My literature professor asked us to write down three things that would bring happiness. One of… My literature professor asked us to write down three things that would bring happiness. One of my classmates wrote “love.” I had thought about putting it down myself but wrote a short list of material items instead. Love is cliché.
Upon hearing love, however, my professor, Uma Satyavolu, threw out her arms in excitement. “Why, of course!”
She went on to say that she had taught courses in Shakespeare, and students shifted uncomfortably in their seats when confronted with sonnets.
“It took me a long time to understand adolescent love,” Satyavolu said. “Why, if someone says, ‘I am deeply, passionately in love with you,’ if someone says ‘I want to spend an eternity with you,’ it’s creepy. Love scares people!”
“But how does anyone woo anyone anymore?” she asked.
Nobody woos anybody anymore, not really. If they do, it’s with late-night texts and mixed messages. If someone writes a love poem, she isn’t going to share it. If someone really is in love, he won’t say it first.
Yet taken at face value, our reluctance doesn’t seem to make sense. Falling in love should be easier than ever before. In America, arranged marriages are obsolete. We can be with the person we really want to be with, regardless of money or caste. We don’t even have to get married if we don’t want to. Birth control and contraceptives mean we can often have sex without becoming sick or pregnant. Homosexuality is more acceptable than in centuries prior.
In literature, characters only fall in love when there is an obstacle — “Romeo and Juliet” is the easiest and most obvious example. And in the greatest love stories, the characters barely know each other. Dante, for example, only saw Beatrice twice in real life, yet she inspired him to write the “The Divine Comedy.” He never had time to know whether she ground her teeth when she slept, who her favorite painter was or even her middle name.
Had it happened today, Dante could have snagged Beatrice’s digits in a heartbeat, and that part of the story would be over. There must still be some sort of obstacle, I thought. If there isn’t an obstacle, how is romance going to survive?
Maybe love isn’t going to last for long. Because it’s easier, we have the opportunity to know too much about it. We can date earlier, so many of us know premarital sex — there’s no mystery there. We’ve been broken up with, fooled around with and stalked by overly sentimental exes. We’ve tasted every type of fruit, and it’s making us nauseous.
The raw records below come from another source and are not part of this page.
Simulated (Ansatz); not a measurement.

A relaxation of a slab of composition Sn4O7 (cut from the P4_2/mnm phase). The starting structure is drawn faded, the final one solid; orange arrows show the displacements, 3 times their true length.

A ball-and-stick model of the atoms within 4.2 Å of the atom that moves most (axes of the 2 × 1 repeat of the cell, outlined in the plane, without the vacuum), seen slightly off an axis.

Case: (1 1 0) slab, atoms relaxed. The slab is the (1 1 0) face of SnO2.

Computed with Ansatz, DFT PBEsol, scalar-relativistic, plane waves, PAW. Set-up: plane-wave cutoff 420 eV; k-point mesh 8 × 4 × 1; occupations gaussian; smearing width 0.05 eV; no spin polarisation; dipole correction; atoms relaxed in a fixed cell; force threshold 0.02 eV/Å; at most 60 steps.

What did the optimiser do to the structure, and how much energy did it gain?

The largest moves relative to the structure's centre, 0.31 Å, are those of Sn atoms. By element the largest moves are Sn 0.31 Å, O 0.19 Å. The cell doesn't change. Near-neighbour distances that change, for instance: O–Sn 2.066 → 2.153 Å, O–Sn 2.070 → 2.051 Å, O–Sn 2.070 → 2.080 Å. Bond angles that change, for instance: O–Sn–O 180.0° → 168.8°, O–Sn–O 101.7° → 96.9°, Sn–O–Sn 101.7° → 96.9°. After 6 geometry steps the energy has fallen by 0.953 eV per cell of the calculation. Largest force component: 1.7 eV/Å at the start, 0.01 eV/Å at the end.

Unwilling to believe that love is on its way out, I stayed after class to talk to Satyavolu. I asked her whether there are obstacles now — challenges to overcome. She hit the nail on the head: “Cynicism,” she said. “Cynicism leads us to create our own obstacles — through infidelity or reluctance or saying ‘I’m not ready for a relationship.’”
She’s right. Just think of the statistics we read daily in the media — that one in two marriages end in divorce, for example. Or that 51 percent of women are single, as The New York Times reported in 2007. Even if the reports are inaccurate, even if not everyone is getting divorced or dying alone, we still know that love is, above all else, risky and impermanent. We’ve experienced the risk and impermanence for ourselves.
“And all those experiences make us cynical,” Satyavolu continued. “Which is the greatest obstacle to overcome. People have this idea that romantic love is for everyone. This is not true. But the people who overcome their cynicism are more likely to find true romantic love, to open themselves up to the possibility of it.”
I asked her why — with everything we know about love failing and ruining our lives — we would want to overcome our cynicism. Maybe we’ve learned not to open ourselves up for a reason. Maybe cynicism is just an evolutionary tactic to keep us from getting hurt. In the meantime, being cynical doesn’t stop us from finding companionship in friends or making booty calls when we seek company between the sheets.
“Love is altruistic,” Satyavolu said. “It is sex and it is companionship, but it is more than that — it is the greatest thing because it also involves giving more of yourself than you can ever give to anyone else, more than you can give to a friend or your parents or children.”
“Love gives us the chance to go above and beyond the basic call of humanity,” she said.
Odysseus didn’t cross the ocean because he wasn’t getting enough attention from the women he met. He wanted to pay attention to Penelope. Same thing with Dante — he had plenty of saints to distract him in heaven, but he followed Beatrice through it all. Romeo and Juliet, even though they were pretty extreme, transcended their survival instincts because love provided the opportunity for something beyond their everyday existence.
I know it’s corny, but the more I think about it, the more I feel the tiniest of hairline fractures cracking my cynical shell.